An Intake Form for Data Requests

A couple of weeks ago, I posted a question from our data team’s intake form on Twitter:

… which kicked off a conversation around intake forms more generally. I got many requests to share more about our data team’s intake form and I’m happy to do that in this post. If you want to skip ahead, you can check out a sample form here.

In the beginning, there was no form

Our data team formed in January and consists of three people — a data scientist (me) , a data engineer, and an analyst. We soon started getting data requests from all over the company, which would come to us, individually, via Slack channels, emails, meetings, and good ol’ fashioned desk drop-bys (remember those?).

Some of these requests were truly painless; they came to us fully-formed and were easy to knock out. Others needed follow-up, with clarifications coming at the (varying) speed of circle-back DMs, and required legwork just to nail down the ask or define the scope. To say that we were doing lots of context-switching would be an understatement. We realized that a more uniform, automated way of gathering requests would help us to better track and triage them, and decided to create a centralized intake form.

We modeled our new intake process after our design team’s, who had done a great job of creating and introducing request forms to our company. Following their lead, we posted links to the intake form in our Confluence space and our “public” Slack channel, and made filling form submission the first step to getting a request on our radar. Once submitted, the forms come to my inbox (as the team’s lead and manager), and I figure out next steps (further conversations, kickoff meetings, tickets, prioritization, etc.).

Questions we ask and why

Our intake form is opinionated. Years of designing and carrying out analyses has taught me that the more context I have up-front, the better my analysis will be. So, our intake form is designed to gather as much context as we can reasonably get in a few questions.

You can check out a sample intake form here, but I want to call out a two of my favorite pre-analysis questions and why I recommend asking them:

  • What decision will you make or action will you take with this data?
    When I’m framing an analysis, it’s helpful to know how the deliverables I provide will be used before I start working on them. The planned decision or action heavily informs the design of an analysis or test from start to finish.

    This question also underscores that work requested from our team should result in action. (Nobody wants to spend time creating something that goes unused, or pull numbers for numbers’ sake.)

  • What is the real problem you’re trying to solve?
    There is often a gap between the request as stated on a form and the larger problem it’s trying to solve. As the data subject matter expert, understanding the why behind a request gives me an opportunity to add value by working with the requester to fill any gaps. Most often this means recalibrating the analysis based on a combination of the data available (and its quality), the ‘real’ question we’re trying to answer, and any work on similar problems that is in-progress or already complete.

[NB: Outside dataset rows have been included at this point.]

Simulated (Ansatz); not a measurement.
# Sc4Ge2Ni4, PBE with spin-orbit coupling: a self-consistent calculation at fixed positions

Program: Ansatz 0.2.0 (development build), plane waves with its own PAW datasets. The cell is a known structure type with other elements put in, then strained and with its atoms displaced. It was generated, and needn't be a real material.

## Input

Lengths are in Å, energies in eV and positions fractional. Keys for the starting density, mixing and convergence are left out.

A good rule of thumb is that if you find yourself asking the same analysis-framing question 3 times, it’s a good candidate for your intake form.

A little friction goes a long way

One thing we were mindful of while creating an intake form is that we were adding friction to the data request process. Doing so purposefully and in small doses has made our intake process much smoother, and has reduced the amount of work needed to collect pertinent information for data requests. An ideal balance is just enough friction to filter out lazy asks, but not so much that you discourage folks from bringing their requests to you.

We’ve structured the form in a way that tries not to add too much overhead to simple requests. If you walk through it, you’ll notice the form has some basic control flow logic based on request type; so for example, we make it very easy to report a bug by asking only two questions (“what needs to be fixed?” and “is this a blocker?”).

Our intake form isn’t a substitute for conversation; it’s the foundation for it. Adding this step before a kickoff conversation provides us with extremely useful information and gives us context and time to digest and prepare, making our conversations more informed and more productive. Put another way: the answers provided on the form aren’t taken as gospel; they help to understand the ask, and give us a better foundation for further conversation.

Further iteration

I’ve loved reading through the conversation started by my tweet, and it’s already given me lots of ideas for iterating on our form. In that spirit, I wanted to share a couple of intake questions I found interesting:

  • Who will see this deliverable?
    Knowing your audience is key for creating an appropriate deliverable! A data person may be okay with a metric labeled median_days_conversion, but that metric would probably need more context to land in a board room.

    Above said, I can’t tell you the number of times I’ve created a deliverable for one team and received questions or feedback from another. Unless the thing lives on my computer, I assume it will be shared, but asking with who specifically is intriguing.

  • Will this deliver business value within 90 days?

    This straight 🔥 is brought to you by GitLab’s visualization / dashboard request template, and reminds me of a question we used at a previous company, basically “Which OKR will this move?” (with a link to the company-wide OKRs).

    Asking these kinds of questions outright both reduces lazy asks and ensures that your work will deliver meaningful value to your organization; both are wins in my book.

If you’re considering creating your own form, I can’t recommend templating, in general, enough. Before this form, I worked on a couple of similar ideas (a ticket template and hypothesis / analysis outline docs), and many of the questions on our form came from these past experiences — all of which improved data team workflow. I hope our intake form template is helpful as a jumping off point for anyone who wants to create something similar in their company.

If you’ve created something similar for your company, or have questions about our form, I’d love to chat more on Twitter or in the comments here. If you’d like to get new posts delivered to your inbox, please subscribe via the link below. Thanks for reading!

3 thoughts on “An Intake Form for Data Requests”

  1. Love this, Caitlin, thanks for sharing!
    I work on a team that receives a lot of requests through all the various channels you mentioned – and they often come through in the format “I need ‘x’ solution to solve my problems” v. “I have ‘y’ problem, can you help me solve it?”

    I love the quote from “Inspired” author Marty Cagan, “…fall in love with the problem, not the solution.” We’ve found that framing our conversations through this lens can help uncover the right questions to ask; questions that can ultimately end up on intake forms and other standardized processes that are meant to help scale a team’s impact.

    Liked by 1 person

  2. I wish more companies had something like this to start or that more people were aware of it. It’s one of the first things I talk through with companies (whether that’s in consulting or as I’ve interviewed for a position) – who receives the work, what is supposed to be the end result, does it drive business metrics, how often should updates be expected (if at all), who else needs to be involved to ensure a clear view – too often companies miss many of these. Thanks for bringing what you’re doing to light!


  3. This is exactly what we are doing with our new webform! People emailing saying “can I have some data”, and then I spend ages trying to get out of them what they need it for, who they need it for, and what they actually mean by data (usually statistics rather than data when it comes down to it).